Houston Employee Sends Help to Hurricane Sandy Survivors

Volunteers unloading a UPS truck full of Amazon donations to Jersey City Sandy Recovery.

As a child, Direct Energy employee Leah Barton loved visiting New York City, marveling at the hustle and bustle and densely-packed skyscrapers.  After Hurricane Sandy hit, Barton was struck by news of high-rises still without power and heat.  Seniors, children, single moms, and those least able to cope with disaster were trapped on high floors without elevator access, food, or even water as temperatures dropped.

New Yorkers sprang into action, with neighbors helping neighbors and former members of the Occupy Wall Street movement reshaping themselves as relief workers in Occupy Sandy. “I was inspired by their direct action,” says Barton.  “I had to do something.”
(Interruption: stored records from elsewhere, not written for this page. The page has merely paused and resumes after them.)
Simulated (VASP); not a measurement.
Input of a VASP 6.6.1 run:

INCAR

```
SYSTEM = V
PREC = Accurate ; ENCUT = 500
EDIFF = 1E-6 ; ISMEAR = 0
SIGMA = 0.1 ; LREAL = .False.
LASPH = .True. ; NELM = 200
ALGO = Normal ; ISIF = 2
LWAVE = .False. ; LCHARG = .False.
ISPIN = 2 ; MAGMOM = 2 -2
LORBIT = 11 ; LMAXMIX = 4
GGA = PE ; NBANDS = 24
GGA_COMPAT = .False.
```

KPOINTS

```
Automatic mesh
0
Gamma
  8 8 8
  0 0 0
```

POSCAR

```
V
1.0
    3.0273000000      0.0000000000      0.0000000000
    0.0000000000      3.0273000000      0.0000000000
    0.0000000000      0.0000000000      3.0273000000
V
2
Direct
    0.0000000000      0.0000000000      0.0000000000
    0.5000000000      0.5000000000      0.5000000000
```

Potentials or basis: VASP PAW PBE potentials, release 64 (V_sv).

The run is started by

However, Barton lives in Houston, far from affected areas.  Seeing online appeals for blankets, food, and other basic supplies, she headed to Amazon and stumbled upon the Occupy Sandy “Wedding” Registry, a way for donors to send much-needed items to Brooklyn, NY.  “With Amazon’s extensive inventory and powerful distribution network, the potential was huge,” Barton explains.

Barton saw an opportunity to extend the concept into New Jersey and quickly created the Occupy Sandy NJ Wedding Registry.  Partnering with Jersey City Sandy Recovery, a group of volunteers who had set up operations in the historic Barrow Mansion, she started spreading the word.

Response has been tremendous.  After just over a week, the registry has collected over $100,000 worth of donations including 29,000 diapers, 5,000 batteries, 1,000 toothbrushes, 900 bottles of cleaning supplies, 800 blankets, 200 coats, 30 generators, and more.  “I’ve learned a lot about managing inventory, social media, and disaster response!” exclaims Barton.

To help those in need, click here to donate.  To learn more, visit http://interoccupy.net/occupysandynj/ or follow the continued efforts of @SandyRegistryNJ on Twitter.

Says Barton, “There’s still a long way to go.  Coastal areas are devastated.  Two weeks after the storm, 25% of residents in affected New York City Housing Authority buildings are still without heat.  But we can all do our part.”